The biggest difference between a decoration and a devotion is the motivation behind it. When I was younger my motivation for my hair started out with the best of intentions but over time it evolved. God sees/saw my heart and He saw the intention that I had in my heart when I did my hair. If I take a curler to my hair with the thought process of “I wonder how many compliments I can get if I style this a certain way,” or “I have to make my hair stand out in the crowd so that everyone sees me and wants to know who I am…” those thoughts are about myself, and God knows that.
That was my thought process. That was my intention.

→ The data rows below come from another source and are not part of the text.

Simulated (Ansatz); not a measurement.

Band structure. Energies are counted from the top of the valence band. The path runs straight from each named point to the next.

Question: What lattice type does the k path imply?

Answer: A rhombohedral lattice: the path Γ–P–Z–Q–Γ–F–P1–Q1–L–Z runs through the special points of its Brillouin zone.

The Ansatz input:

I lived for a long time using the term “apostolic identity” and using my appearance as my “spiritual calling card”. Yes, those are real terms that we used in my home growing up. It was instilled in me that as a female in the holiness movement that people needed to be able to recognize that there was something different about me from across a parking lot or store. I had to look ‘separated’ and the verse Romans 12:1 (I beseech you therefore, brethren, by the mercies of God, that ye present your bodies a living sacrifice, holy, acceptable unto God, which is your reasonable service.) was often used as an example that our bodies meant our appearance and that was the sacrifice that proved our holiness and was the least we could do for God.
Growing up, (whether this was intentional or not) everything was about our appearance. Especially as a girl, the way I looked and dressed counted for absolutely everything. Looking back now it is no wonder that I became obsessed with how my hair looked at all times.
Obsessing is what I did. I spent hours and hours damaging every hair on my head with a curling iron and multiple perms. My clothes and body (not to mention room and bathroom) were caked with layer upon layer of hairspray. I worked hard perfecting my hair. I worked hard to declare and show my dedication and devotion to God with my hair. I had to prove my love, I had to show my love. I had to gain attention. My decoration (my hair/appearance ) was my symbol of devotion, my calling card to the world.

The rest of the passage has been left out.